Las Huertas Creek, New Mexico
I thought for a while about this blog title. I threw out “Mother Nature”, “Life and Death”, “Life Stories”, “Leaves”, etc. Finally, “A Testament to Life” drifted to the top of the list.
After all, that is what this picture, and all my tree leaf images, is about.
Have you ever thought about a leaf’s life? It starts as a tender bud unfurling from a branch. The leaf hangs on tightly, dependent upon the branches, the tree trunk, and deep roots to give it form. Once it unfurls, it soaks up sunshine and nutrients from the very air itself to create sweet sugars for this family called a tree. It grows larger.
I have seen birds pluck tender buds in the springtime, and those buds never become leaves. But on the other hand, a bird thrives and weeks later it will build a nest in the same tree, hidden and sheltered by other leaves.
Winds and rain come with the seasons and batter and tear at the leaf. Still, the leaf hangs on, flexible enough to bend and let adversity pass it by. Insects sometimes munch an edge of a leaf, or suck the juice from it. And you know what the leaf does? It “talks” with chemical molecules to attract pest eating insects so it can survive. It literally calls for help. Then, scarred and torn, it continues with its life of creating sweet sugar.

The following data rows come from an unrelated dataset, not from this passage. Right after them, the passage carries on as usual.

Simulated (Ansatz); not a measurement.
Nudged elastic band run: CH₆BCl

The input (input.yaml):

One day, fall arrives. Hormones from the tree, less sunshine and cooler temperatures cause the leaf’s veins to narrow. Sugars become trapped. Then the leaf does the most amazing thing. It uses the sugar and light to produce vivid colors. A barrier of cork grows at the base of the leaf, until one day, it falls free of the tree and of life.
This then is the beginning of its last hurrah. The leaf drifts with the wind, letting itself be carried. Some unknown force guides it until it lands where time and decay will strip it of all that remains. And somewhere in these last moments of its life, if I’m lucky, I will see this miracle laying on the ground, arranged in a tableau only nature can create.
And, if you’re thinking this is an analogy of our own brief time here on earth, well, you’re right.